As you might have noticed, we've published a lot of new tutorials on symfony 1.1 on this blog during the last two weeks.

These tutorials are also permanently available in the symfony cookbook:

They are quite easy and fast to read as they are short and focus on a single subject.

As they are all independent from each other, they are also very simple to translate. Anybody with one hour to share can translate a tutorial in his native language. That's a great way to contribute back something to the community and help spread the word about symfony around the world. As of now, the cookbook has some translations in portuguese, french, spanish, and german. It also means that many different authors can contribute to this series of tutorials.

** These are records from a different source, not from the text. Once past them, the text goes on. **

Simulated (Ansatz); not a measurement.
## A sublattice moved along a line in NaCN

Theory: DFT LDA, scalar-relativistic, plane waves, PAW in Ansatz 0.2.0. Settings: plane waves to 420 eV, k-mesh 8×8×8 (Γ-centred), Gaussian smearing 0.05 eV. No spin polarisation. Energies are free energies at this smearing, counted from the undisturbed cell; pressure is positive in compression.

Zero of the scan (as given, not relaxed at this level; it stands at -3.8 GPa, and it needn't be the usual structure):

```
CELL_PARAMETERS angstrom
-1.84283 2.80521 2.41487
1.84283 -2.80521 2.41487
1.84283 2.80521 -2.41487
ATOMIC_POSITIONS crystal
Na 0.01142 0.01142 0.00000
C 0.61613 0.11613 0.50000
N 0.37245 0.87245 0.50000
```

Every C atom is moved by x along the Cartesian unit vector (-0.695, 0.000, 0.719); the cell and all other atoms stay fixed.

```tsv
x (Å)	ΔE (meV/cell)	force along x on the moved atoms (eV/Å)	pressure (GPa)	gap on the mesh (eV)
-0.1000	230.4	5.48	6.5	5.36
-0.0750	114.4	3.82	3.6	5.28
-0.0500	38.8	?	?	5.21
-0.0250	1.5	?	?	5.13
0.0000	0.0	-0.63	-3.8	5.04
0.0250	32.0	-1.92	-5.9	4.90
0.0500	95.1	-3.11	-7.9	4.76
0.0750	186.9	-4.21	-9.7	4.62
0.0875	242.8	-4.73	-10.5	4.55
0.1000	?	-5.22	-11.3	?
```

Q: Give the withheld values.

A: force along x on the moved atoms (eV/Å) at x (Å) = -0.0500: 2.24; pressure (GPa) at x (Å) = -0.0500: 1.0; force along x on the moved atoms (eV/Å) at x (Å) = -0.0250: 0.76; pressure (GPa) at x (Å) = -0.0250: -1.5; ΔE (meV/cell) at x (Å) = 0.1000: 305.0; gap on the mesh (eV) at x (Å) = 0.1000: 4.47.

To help organize this documentation and translation effort, I am very happy to announce a new mailing-list on Google Groups:

http://groups.google.com/group/symfony-docs

All the documentation sources (the symfony book, the upcoming forms book, the askeet tutorial, the tutorials, and the cookbook) are in the markdown format and are available in the symfony subversion repository. Each day, the online documentation is generated from the latest version of the repository, which means that all the changes are automatically available the next day on the symfony website.

So, if you want to translate a tutorial or have an idea for a new one, here is the process:

  • Subscribe to the new mailing-list
  • Discuss what you want to do (write a new tutorial or translate an existing one)
  • Write or translate
  • Test your markdown by converting it to HTML with the symfony online converter
  • Publish your work on the mailing-list for review
  • Ask for a SVN account (email me with your trac login)
  • Commit your changes to the repository

Even if symfony has already one of the best documentation ever for an Open-Source project, you can help us make it even better.